Bravo Brio Restaurant Group's Earnings: Fewer Customers Doesn't Bode Well For Shareholders
- Bravo Brio Restaurant Group’s year-to-date revenue and net income fell due to fewer customers.
- Bravo Brio Restaurant Group saw more free cash flow due to a rightful slowdown in expansion.
- Bravo Brio wants to go in debt to buy back shares which will further compromise its balance sheet.
On Nov. 7, Italian restaurant chain Bravo Brio Restaurant Group (NASDAQ: NASDAQ:BBRG) came out with its Q3 2014 quarterly statement which followed up with more detail on its earnings announcement released Nov. 6. The company is not doing so well. Here's why.
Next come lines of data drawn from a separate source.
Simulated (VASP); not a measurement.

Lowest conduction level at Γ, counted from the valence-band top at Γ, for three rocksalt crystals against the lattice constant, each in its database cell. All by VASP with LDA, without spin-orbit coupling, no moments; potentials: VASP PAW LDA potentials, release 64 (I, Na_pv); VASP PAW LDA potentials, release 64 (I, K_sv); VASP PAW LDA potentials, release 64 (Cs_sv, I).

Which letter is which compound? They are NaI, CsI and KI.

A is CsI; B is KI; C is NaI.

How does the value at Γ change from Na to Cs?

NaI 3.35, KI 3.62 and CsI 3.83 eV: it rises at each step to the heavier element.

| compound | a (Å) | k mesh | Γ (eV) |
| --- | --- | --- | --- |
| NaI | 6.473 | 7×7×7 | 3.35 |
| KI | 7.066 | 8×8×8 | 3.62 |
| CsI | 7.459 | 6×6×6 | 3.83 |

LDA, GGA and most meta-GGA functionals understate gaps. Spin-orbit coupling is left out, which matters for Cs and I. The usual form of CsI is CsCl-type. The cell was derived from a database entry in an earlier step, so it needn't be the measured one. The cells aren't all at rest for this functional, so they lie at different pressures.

Losing ground in a competitive marketplace
Bravo Brio Restaurant Group saw its year-to-date revenue decline 1% due to intense discounting by the company's competitors. The company saw its year-to-date comparable sales decline 5.3%. Guest count declined 6.8% which is a bad thing. Fewer customers means fewer opportunities for sales and to build rapport which enhances its brands over the long-term. The company operates under two brands-Bravo and Brio-which saw year-to-date same store sales declines of 6% and 5% respectively. This means the entire company is suffering which doesn't bode well for the investor. The decline in revenue filtered down to net income which has decreased 22% vs. the same time last year.
Free cash flow increased
Incredibly, Bravo Brio Restaurant Group saw its free cash flow increase 3,102% going from $225 thousand this time last year to $7.2 million this year. However, this mostly occurred from sources other than profitability such as favorable accruals within its assets and liabilities as well as lower capital expenditures due to lower expansion and the timing of spending on construction projects. The company has opened two restaurants this year vs. four the same time last year. This represents a wise move considering its customer traffic woes.
Balance sheet lacks cash
Last quarter Bravo Brio Restaurant Group's cash amounted to a scary $346 thousand which equated to a microscopic 0.34% of stockholder's equity. Personally, I like to see a company holding cash amounting to 20% or more of stockholder's equity to get it through tough times. Its cash balance represents a small amount compared to its $14.4 million in long-term debt. However, its debt only equates to 14% of stockholder's equity which lies respectably below my personal threshold of 50%. So far this year, Bravo Brio Restaurant Group's operating income exceeds interest expense by 15 times vs. 17 the same time last year mostly due to lower operating income of 28%. The rule of thumb for safety lies at five times interest or more.
The future doesn't look good
It's obvious that Bravo Brio Restaurant Group operates in an immensely competitive environment. Management expects that same store sales will exceed 5% in the negative range. They also lowered their revenue range estimate to $405 million to $408 million from $405 million to $410 million.
Moreover, the company plans on going in debt to buy back shares further compromising its balance sheet for a capital return process with only theoretical benefits, in my opinion. The company also trades at a P/E ratio of 49 vs. 19 for the S&P 500 and 25 for the industry average meaning it possesses high market value risk in addition to the fundamental risks highlighted above. Investors should definitely stay away from this company until the fundamentals improve.